BRUNSWICK, Ga. (Reuters) – A jury was shown videos on Thursday of Ahmaud Arbery walking around a vacant property on earlier visits to the mostly white southern Georgia neighborhood where the Black man was chased and shot by three white men who are now on trial for murder.
The videos were pulled from surveillance cameras installed in an unoccupied, half-built house in Satilla Shores that plays a crucial role in the case. Arbery visited the site multiple times at night in the months before his death, the final visit taking place just minutes before he was shot.
“I got a trespasser,” Larry English, the property owner, said in a call to police after the first recorded visit made by Arbery on the night of Oct. 25, 2019, which was played in Glynn County Superior Court on Thursday.
Gregory McMichael, 65; his son Travis McMichael, 35; and their neighbor William “Roddie” Bryan, 52, have pleaded not guilty to murder, aggravated assault and false imprisonment. They face life in prison if convicted of murder.
The visits to the unoccupied property have become a central part of the defense case.
The McMichaels say they were aware of reports of an unidentified Black man wandering around the property and that Travis McMichael had even glimpsed Arbery on the property on an earlier visit in February.
They thought Arbery might have been that same man when he ran past the McMichaels’ driveway in Satilla Shores on Feb. 23, 2020. Prosecutors say Arbery was an avid runner out for a Sunday afternoon jog.

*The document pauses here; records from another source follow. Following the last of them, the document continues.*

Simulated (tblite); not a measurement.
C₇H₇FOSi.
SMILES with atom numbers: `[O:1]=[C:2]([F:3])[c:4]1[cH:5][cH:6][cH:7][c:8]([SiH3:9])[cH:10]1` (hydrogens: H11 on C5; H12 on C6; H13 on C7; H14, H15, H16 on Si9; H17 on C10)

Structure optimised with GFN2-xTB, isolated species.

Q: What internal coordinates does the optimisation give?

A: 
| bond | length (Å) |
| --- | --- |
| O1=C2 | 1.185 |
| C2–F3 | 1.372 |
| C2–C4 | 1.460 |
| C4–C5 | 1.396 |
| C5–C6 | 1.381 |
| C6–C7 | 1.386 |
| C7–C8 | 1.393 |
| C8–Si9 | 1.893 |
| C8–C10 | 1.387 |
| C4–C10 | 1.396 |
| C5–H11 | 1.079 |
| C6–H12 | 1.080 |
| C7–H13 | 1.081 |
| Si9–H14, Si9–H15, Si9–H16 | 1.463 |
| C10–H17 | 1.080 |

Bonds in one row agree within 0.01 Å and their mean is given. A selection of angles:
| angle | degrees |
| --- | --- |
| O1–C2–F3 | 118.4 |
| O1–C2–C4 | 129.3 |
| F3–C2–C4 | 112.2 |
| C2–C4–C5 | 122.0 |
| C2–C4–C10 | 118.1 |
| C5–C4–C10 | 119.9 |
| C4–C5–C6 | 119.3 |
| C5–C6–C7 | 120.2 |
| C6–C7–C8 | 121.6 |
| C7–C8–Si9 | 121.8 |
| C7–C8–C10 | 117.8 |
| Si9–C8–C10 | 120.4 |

The men pursued Arbery in pickup trucks before the younger McMichael pointed a shotgun and fired as Arbery ran toward him and reached at the weapon. Their lawyers say this was justified self defense.
In a video deposition recorded in September and played to the jury, English said he had been slowly building his riverside house in Satilla Shores.
“My dream was to have a place on the water,” he said. He knew local kids sometimes roamed about the property, which was unfenced. He testified that he worried about people having an accident around the boat dock out back so installed surveillance cameras that sent videos to his phone.
The clip of Arbery walking around the dock during the visit in October 2019 was played, along with a recording of the call English made to police to report a trespassing “colored guy” with tattoos on his arms and curly hair. English told police the man may have been drunk or on drugs as he was “plundering around” the property.
In the deposition, English said he decided soon after that it was more likely the man was not intoxicated but moving cautiously in the dark in a way that looked odd on the night-vision video.
Nothing was taken that night, English said. A clip from November showing a man and woman, both white, wandering through the property at night was also played, along with the call English made to police to report them.
Videos of three other night-time visits made by Arbery in November, December and February were played. Some fishing equipment and a cooler had gone missing from one of English’s boats at some point, but nothing was taken on the days Arbery was seen there, English said.
English showed the clips of Arbery to some of his neighbors, and the McMichaels have said they knew about the reports of an unknown Black man roaming around the English property when Arbery ran by their driveway on Feb. 23, 2020.
English said he sometimes made friendly chitchat with the McMichaels, and that he had never met or spoken with Bryan.
He said he asked only one neighbor to keep an eye on his property, and it was not any of the defendants. He later heard that Travis McMichael had joined that neighbor and called 911 during the visit Arbery made on the night of Feb. 11, 2020, to report an unfamiliar Black man on the property.
English has also said through a lawyer that he later concluded that Arbery had been stopping by for a drink of water from a faucet on his property, which was not in the view of any of the surveillance cameras.
(This story was refiled to include dropped word ‘in’ in headline.)